Seven years after receiving a federal earmark for funding, the Greenfield Street Project officially started Thursday.
The project is to improve traffic flow by eliminating a turn off of Greenfield Street onto Market Street which leads to a potentially dangerous curve onto Perry Street. The project is to provide a direct connection from Greenfield Street to Perry Street with a new, 16-foot-wide single westbound lane through property owned by Heidelberg University, where the Aigler Alumni Building is located.
Tiffin City Administrator Deb Reamer said a substantial portion of the project is to be completed by Aug. 24, with all work to be finalized by Nov. 2.
PHOTO BY PAT GAIETTO
Jack Allison of Helms and Sons Excavating shovels debris while Ryan Black runs the saw while working on Greenfield Street Thursday afternoon.
"I am so excited to see this finally moving forward ... after seven years," said Tiffin Mayor Aaron Montz, who gave his gratitude to the late U.S. Rep Paul Gillmor who earmarked the funds for the project in 2005.
"This was kind of Paul Gillmor's last hurrah, and we can't thank him enough for it."
Gillmor also secured funding for another project nearby on Sarah Street and improvements on Miami Street, which included the campus of Tiffin University, completed December 2009.
Gillmor's original earmark made $1.36 million available for the project, which was reduced to $1,239,425.
DGL Consulting Engineers LLC of Maumee was in charge of design for the project, and Helms and Sons Excavating of Findlay is the contractor. The original construction budget was $818,000, according to City Engineer Curtis Eagle, and the city accepted a bid of $470,528 from Helms and Sons April 30.
Montz said the project coming in at a little more than $400,000 under budget allows for the city to consider a second phase of the project. He expects to also have funding available after completion of the project on Sarah Street, for which $1.8 million has been set aside.
Eagle said improvements to Sarah Street are in the preliminary phase. Ideas include burying some utility lines in the area, improving foot and vehicle traffic and making the area more aesthetically appealing.
He added the next phase would have to be started from scratch, to explore limitations and options.
Reamer said one of her greatest concerns as she began to research the project was detours. While the construction crew was tasked with setting up an alternate route for area drivers, city heads took it upon themselves to set up a detour for National Machinery, also located on Greenfield.
Although most of the work will be done before classes start for many students at Heidelberg University, there is to be work throughout the fall. But Heidelberg President Robert Huntington said he could not be happier to see the project come to fruition, which he said is as much an improvement to aesthetics as it is for safety and commerce.

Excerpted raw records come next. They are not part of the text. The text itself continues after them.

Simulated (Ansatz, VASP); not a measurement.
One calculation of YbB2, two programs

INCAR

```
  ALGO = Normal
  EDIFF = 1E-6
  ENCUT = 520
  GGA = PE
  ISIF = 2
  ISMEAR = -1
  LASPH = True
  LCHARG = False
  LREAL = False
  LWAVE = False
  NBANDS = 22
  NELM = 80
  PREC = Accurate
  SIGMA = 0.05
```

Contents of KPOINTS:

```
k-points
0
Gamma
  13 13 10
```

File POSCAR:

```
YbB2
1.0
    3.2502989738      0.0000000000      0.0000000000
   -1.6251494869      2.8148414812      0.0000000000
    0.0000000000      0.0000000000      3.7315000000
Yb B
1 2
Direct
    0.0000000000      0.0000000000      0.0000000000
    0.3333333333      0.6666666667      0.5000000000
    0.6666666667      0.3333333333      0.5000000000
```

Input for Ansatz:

Huntington said from the standpoint of Heidelberg he is "just thrilled," because it will improve the entrance to the university and the traffic flow for people visiting campus, but he said he hopes others also see it as an improvement for all of Tiffin.
"I'm hoping the community at large feels good about it - they'll look at it as another improvement to Tiffin," he said.
Montz echoed Huntington.
"It's a very exciting time, not just for Heidelberg but for all of Tiffin," Montz said.